In August 2015, I attended a National Center for Research on Evaluation, Standards, and Student Testing (CRESST) conference on gaming, simulations, and assessment. However, this is not necessarily as new a topic as one might think. In 1998, Dr. Joy McLarty and I presented at a conference in Chicago on simulations for assessing workplace readiness. In 2001, Dr. Randy Bennet from Educational Testing Service (ETS) and I presented on games and simulation at a conference sponsored by the Bill and Melinda Gates Foundation. A number of conferences have dealt with this concept since then, and hundreds of researchers have presented and published on this topic. The question now is, “Why aren’t we using games and simulations to assess students?”

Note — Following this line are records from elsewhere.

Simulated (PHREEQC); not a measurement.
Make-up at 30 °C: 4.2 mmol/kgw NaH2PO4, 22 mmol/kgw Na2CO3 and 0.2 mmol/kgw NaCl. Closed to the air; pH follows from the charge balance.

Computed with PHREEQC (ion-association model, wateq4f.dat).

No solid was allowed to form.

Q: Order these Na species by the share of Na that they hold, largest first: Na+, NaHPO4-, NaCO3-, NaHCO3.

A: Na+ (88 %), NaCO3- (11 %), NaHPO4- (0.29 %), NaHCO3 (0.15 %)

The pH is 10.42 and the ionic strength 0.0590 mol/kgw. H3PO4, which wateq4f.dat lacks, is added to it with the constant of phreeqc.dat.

Some reasons include technological changes and improvements, difficulty and expense to produce games and simulations, and measurement challenges to analyze the data from such activities. However, the list goes on and on. Those who have been involved in developing and deploying technology-enhanced items have already seen some of the challenges in using modern technology in accountability testing. Assessment systems cannot fail because the stakes are too high, and when they do they make both local and national headlines. Therefore, any major change to assessments should be handled with great care.

Assessment progress has often been slow. For example, when I was a student in the 1950s it was commonplace to put all the students in the cafeteria to take a standardized test such as the Kuder-Richardson or the Iowa Test of Basic Skill. In those early days, we did not use pencils but rather marked our answers using a pin with a T-shaped handle to put a hole in the answer sheet. I don’t have to tell you what young boys were like with those pins in a confined space. The pins were replaced the no. 2 pencil pretty quickly. Over the course of 30 to 40 years, the testing industry perfected the mode of paper/pencil testing and optical and image scanning of test documents.

Similarly, it will take time to perfect online administrations that use the increasing capabilities of our digital world. We may not, however, have 30 years to get it right. The expectations for high-stakes accountability testing have never been greater and will only increase.

From a measurement viewpoint, how do we analyze the enormous amount of data contained in a student’s data stream in a simulation or game? Our current measurement models make assumptions that the test is uni-dimensional, the items are independent of each other, and the data is sample independent. Multidimensional item response theory (MIRT) is a new development, but it isn’t used operationally quite yet and the number of dimensions is limited. Therefore, as we move to more complex models such as simulations or games, we will need new methods for evaluating effectiveness and scoring tests containing these new methods. The psychometric challenges are great, but they can be overcome. In the simplest method, the data stream could be broken down into component parts that are uni-dimensional and then analyzed as a series of independent events. This would require a very large number of computations and the development of an algorithm to put the parts back together in order to make inferences about the whole simulation or game section. Similarly, MIRT might be applied in a similar fashion limiting the number of dimensions put into each set of analyses.

Add to this the validity question of assessing students in ways in which they are not yet being taught. Think about providing a graphing calculator for an algebra test to a student who has never used one. It creates an invalid situation for that student. Or, put another way, it disadvantages students who have not used — or have not been taught to use — graphing calculators.

With all this in mind, one should look at the games and simulations at PBS Kids. Although aimed at younger children, the group produces some very interesting pieces. In addition, groups like Glass Labs are building simulations, and games such as SimCity Edu attempt to define educational outcomes that result from playing them. This leads to the need to carefully plan games and simulations with respect to the educational outcomes. However, this development effort will require far more time and expertise to develop than the simple items we currently work on today.

The bottom-line is that there is a great deal of work to be done before we use simulations and games in high-stakes accountability testing. It will require the inclusion of simulations and games in classroom instruction; the meticulous documentation of learning outcomes to be assessed by games and simulations; new methods of capturing and analyzing student data streams; and new ways of reporting student results that use the enormous amounts of data contained in these types of assessments. Yet we should continue to work on this concept as it holds great promise for assessing students in a more compelling environment and hopefully in a more accurate manner as well.